Twitter provides a wonderful source of semi-static training material. I say “semi-static” since the tweets themselves are static but the source, be it a user or tag, is always changing; this means we would want to take a snapshot of a selection of tweets. With Go this can be done quite trivially using a lovely module named twitter-scraper. This module makes gathering data from Twitter easy as pie. To demonstrate this, let’s look at some code.
scraper := twitter.New()
fmt.Println(fmt.Sprintf("%s@%s", Magenta("Training on "), user))
for tweet := range scraper.GetTweets(context.Background(), user, sample_size) {
wg.Add(1)
go Train(tweet.Text, chain)
}
wg.Wait()
Here we created a new twitter-scraper object then using the username provided (user
), we get sample_size
amount of tweets from their profile in
parallel. Then we take the text from the tweet and feed it into the Train
command.
This can handle up to ~3200 tweet retrievals at a time and using the goroutines method of retrieval makes it extremely fast.
Now we have data to work with.
gomarkov⌗
gomarkov is another fantastic module which allows us to use Markov chains fairly easily compared to writing our
own from scratch. It supports training and generation but even more useful it supports saving to JSON natively which will be useful later on. Let’s look
at that Train
function. Assume we’ve declared our gomarkov.Chain
earlier to pass along to Train
.
func Train(tweet string, c *gomarkov.Chain) {
defer wg.Done()
scanner := bufio.NewScanner(strings.NewReader(tweet))
for scanner.Scan() {
c.Add(strings.Split(scanner.Text(), " "))
}
}
Train
takes a string (in our case a tweet) and a reference to our Markov chain object. After deferring the wait group completion,
we create a new bufio scanner to scan through the tweet text line-by-ling. Looping over the scanner, we add the text to the chain until the end of the
tweet text. As discussed earlier, this processes the string into words and starts assigning them weights on the transitions.
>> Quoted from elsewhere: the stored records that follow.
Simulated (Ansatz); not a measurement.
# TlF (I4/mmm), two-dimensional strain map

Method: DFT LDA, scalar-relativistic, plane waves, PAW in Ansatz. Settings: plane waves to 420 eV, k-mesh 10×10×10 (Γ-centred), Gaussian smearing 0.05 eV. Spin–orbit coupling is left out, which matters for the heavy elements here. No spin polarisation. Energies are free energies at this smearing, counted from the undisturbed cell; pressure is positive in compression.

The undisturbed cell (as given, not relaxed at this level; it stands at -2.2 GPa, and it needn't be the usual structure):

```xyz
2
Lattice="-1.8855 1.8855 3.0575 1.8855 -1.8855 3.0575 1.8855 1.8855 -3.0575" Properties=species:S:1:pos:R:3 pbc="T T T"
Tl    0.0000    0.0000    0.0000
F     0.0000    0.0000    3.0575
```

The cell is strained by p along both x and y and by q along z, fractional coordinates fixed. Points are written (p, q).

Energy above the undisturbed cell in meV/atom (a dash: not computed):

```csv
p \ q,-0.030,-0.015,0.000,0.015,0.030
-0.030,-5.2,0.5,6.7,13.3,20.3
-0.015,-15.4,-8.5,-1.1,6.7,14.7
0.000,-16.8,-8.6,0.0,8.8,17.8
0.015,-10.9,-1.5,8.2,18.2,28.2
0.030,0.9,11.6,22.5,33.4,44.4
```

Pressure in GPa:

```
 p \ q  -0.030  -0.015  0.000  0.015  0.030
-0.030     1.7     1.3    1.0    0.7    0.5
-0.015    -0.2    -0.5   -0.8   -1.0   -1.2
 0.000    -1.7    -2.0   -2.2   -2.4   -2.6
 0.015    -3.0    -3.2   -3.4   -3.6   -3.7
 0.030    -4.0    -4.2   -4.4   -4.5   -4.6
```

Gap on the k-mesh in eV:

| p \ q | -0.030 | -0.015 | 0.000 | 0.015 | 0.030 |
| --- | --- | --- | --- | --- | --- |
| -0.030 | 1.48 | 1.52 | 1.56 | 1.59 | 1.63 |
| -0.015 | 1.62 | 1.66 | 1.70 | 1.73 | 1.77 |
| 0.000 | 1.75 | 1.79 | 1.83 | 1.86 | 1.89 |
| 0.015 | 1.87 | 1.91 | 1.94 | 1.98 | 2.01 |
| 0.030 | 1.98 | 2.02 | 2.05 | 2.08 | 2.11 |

Now we’ve gotten our tweets and trained the chain on all of them, what’s next? Why generation of course!
func GenerateResponse(chain *gomarkov.Chain) string {
tokens := []string{gomarkov.StartToken}
for tokens[len(tokens)-1] != gomarkov.EndToken {
next, _ := chain.Generate(tokens[(len(tokens) - 1):])
tokens = append(tokens, next)
}
return strings.Join(tokens[1:len(tokens)-1], " ")
}
GenerateResponse
is fairly simple. First it creates a slice of strings initialized with gomarkov.StartToken
as the first string then we loop
until the last string in the tokens slice is the gomarkov.EndToken
appending strings to the slice it goes. That is to say, it goes through the chain we trained earlier
starting at a random point then using the weights on the transitions to determine which string to append next. We return the joined slice, omitting
the first and last strings since they’re gomarkov.StartToken
and gomarkov.EndToken
. This returned string will be our generated response which
will be similar to the training material, in our case a tweet.
Now we do a simple loop like this:
for i := 0; i < 5; i++ {
fmt.Println("- " + GenerateResponse(chain))
}
To get an output like this:
Static image so you can read the results:
It’s not going to be perfect but from what the author can tell, it’s pretty convincing with tweets.
Saving⌗
As an extra step we’ll save the model results for future use. Luckily the gomarkov.Chain
type supports native marshalling to JSON.
func Save(name string, c *gomarkov.Chain) {
jsonObj, _ := json.Marshal(c)
err := ioutil.WriteFile(name, jsonObj, 0644)
if err != nil {
fmt.Println(err)
}
}
This saving function is as simple as it gets. It takes a gomarkov.Chain
reference and string name then it marshals the chain to a JSON object.
Last step is writing the JSON to a file, then you’re done. Simple as.
Conculsion⌗
As a wrap up I’ll use the main function of my provided code to summarize it all.
func main() {
chain := gomarkov.NewChain(1)
scraper := twitter.New()
fmt.Println(fmt.Sprintf("%s@%s", Magenta("Training on "), user))
for tweet := range scraper.GetTweets(context.Background(), user, sample_size) {
wg.Add(1)
go Train(tweet.Text, chain)
}
wg.Wait()
fmt.Println(fmt.Sprintf("%s%s", Magenta("Saving to "), user+".brain"))
Save(user+".brain", chain)
fmt.Println(fmt.Sprintf("%s", Green("Samples: ")))
for i := 0; i < 5; i++ {
fmt.Println("- " + GenerateResponse(chain))
}
}
We create a new Markov chain and Twitter scraper then we scrape sample_size
amount of tweets from the user
Twitter account, adding them to the
chain each time for training. Once all the scraping and training is complete, we save the file then print out five generated responses from the
chain as a sampling of the model.
Simple as it gets. You really didn’t need to know anything about Markov chains to write this but it’s always helpful to understand a tool when you’re using it than blindly use it.
n joy